Out of the Past: : “The Naked City” (1948)

“There’s your city, Holloran. Take a good look. Jean Dexter is dead, and the answer must be somewhere down there.” The Dragnet-style narrator sums up the style and summery of The Naked City as Jimmy Halloran (Don Taylor) looks out at the steel and mortar buildings of New York City in all its celluloid brilliance. Jules Dassin brings the heartbeat of Gotham to his noir-crime procedural. Dassin’s documentary style brings an immediacy and an originality to a film with a central mystery that a 5-year old could solve.
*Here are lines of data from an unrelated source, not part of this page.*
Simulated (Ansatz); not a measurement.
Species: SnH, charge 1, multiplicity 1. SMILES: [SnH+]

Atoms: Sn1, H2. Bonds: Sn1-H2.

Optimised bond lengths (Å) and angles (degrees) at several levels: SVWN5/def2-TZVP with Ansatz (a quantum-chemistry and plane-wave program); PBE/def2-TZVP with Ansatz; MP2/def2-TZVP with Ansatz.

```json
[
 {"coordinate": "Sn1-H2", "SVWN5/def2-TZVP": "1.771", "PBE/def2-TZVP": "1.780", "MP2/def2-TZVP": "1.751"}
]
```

A woman has been killed and her jewelry burgled. Homicide Detective Lt. Dan Muldoon (Barry Fitzgerald) and his young protégé Jimmy Halloran (Don Taylor) are sent to investigate the murder. None of the characters are memorable except for the wise cracking Lt. Muldoon. The short Irishman compensates for his lack of vertical height with a wicked sense of humor. The unintended effect of one note detectives and policemen surrounding Muldoon is that he comes off as one of the most memorable characters in any film-noir or film.

The opening of the film shows different “scenes” in the giant metropolis narrated by the producer Mark Hellinger (who died of a heart attack before the film was released) with his hard-boiled New York accent and a nod to radio crime procedurals narration, like Dragnet.  The opening rivals Woody Allen’s Manhattan (1979) with its black and white cinematography of New York. Cinematographer William H. Daniels was nominated for his work on the film. The unsuspecting New Yorkers filmed in the movie lends a realism to the film that relies heavily on the pulse of the city and the Detective that must scour the streets to find the killer. Watching the film almost seventy years after its release allows us to view a time capsule of New York in the late forties. The milk is delivered by a horse-drawn carriage to tenement houses. The film concludes in a terrific on-foot chase scene on the Brooklyn Bridge that is reminiscent of its successor The French Connection (1971) with its docu-style camerawork. The Naked City is unique in its style and use of 1948 New York City and worth a watch for a film lover or historian.